The rise of the Muslim Brotherhood

What’s the biggest surprise in Egypt’s historic, first parliamentary elections since the toppling of President Hosni Mubarak?

That the voting has gone so well. There are few reports so far of corruption or vote rigging, which was standard practice under the 30-year autocratic rule of Mubarak.

And there have been no reports of election violence, which was feared by many as the Monday election came close on the heels of a week of violent clashes in Tahrir Square in which a brutal crackdown by security forces killed more than 30 people and injured more than 2,000.

So what’s the least surprising aspect of these elections?

That the political arm of the Muslim Brotherhood is expected to make significant strides in taking a leadership role in parliament.

Unofficial exit polling reportedly shows the Muslim Brotherhood’s Freedom and Justice Party making big strides in the fertile farmlands of Fayoum, where Islamist movements have been strong in the past, and in the working class neighborhoods of Cairo, where the Muslim Brotherhood’s history of delivering public services has won them a loyal following.

Brookings’ Shadi Hamid has articulated all along that the Muslim Brotherhood will play a prominent role in Egypt’s new parliament, garnering at least 30 percent of the seats in the upper and lower houses by his estimation.

And therefore the United States will have to find a way to work with the Muslim Brotherhood and vice versa. The Muslim Brotherhood has a long and checkered history that includes violence. But it also has a more recent story of renouncing violence and embracing the democratic process since at least 2005 when the then-outlawed movement had underground members who represented about 20 percent of parliament.

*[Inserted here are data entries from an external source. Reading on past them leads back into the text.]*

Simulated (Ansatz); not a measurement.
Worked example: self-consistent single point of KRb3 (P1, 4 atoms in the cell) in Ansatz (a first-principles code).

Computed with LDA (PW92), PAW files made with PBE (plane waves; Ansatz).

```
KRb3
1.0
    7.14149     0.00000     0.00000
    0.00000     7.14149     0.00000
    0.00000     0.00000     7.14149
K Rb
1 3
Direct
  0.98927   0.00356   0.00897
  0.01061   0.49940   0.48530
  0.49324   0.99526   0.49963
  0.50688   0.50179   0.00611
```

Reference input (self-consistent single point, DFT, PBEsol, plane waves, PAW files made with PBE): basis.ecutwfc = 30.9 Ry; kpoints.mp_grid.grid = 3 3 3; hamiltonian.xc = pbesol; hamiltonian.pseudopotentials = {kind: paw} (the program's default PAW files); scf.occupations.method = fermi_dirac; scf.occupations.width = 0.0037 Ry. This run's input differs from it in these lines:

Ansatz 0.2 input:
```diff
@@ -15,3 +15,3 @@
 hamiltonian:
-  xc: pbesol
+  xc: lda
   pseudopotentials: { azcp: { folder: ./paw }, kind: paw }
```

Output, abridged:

With relatively moderate Islamic fundamentalist parties winning in Tunisia last month and in Morocco this month, Egypt’s election results will likely be seen as part of a trend in the Arab world.

And that trend is the rising of popularly elected officials who want their faith as Muslims to shape the policies of their new governments and to play a prominent role in the drafting of new constitutions.

How the role of religion will play out in Egypt and elsewhere will present challenges to the secular elite in the Arab world, to women and to Christian minorities and also to American foreign policy.

The question, as Hamid frames it, is how quickly and how smartly America is able to embrace this challenge and engage in productive dialogue with these popularly elected movements.

That is, if the U.S. truly believes in its own rhetoric about democracy.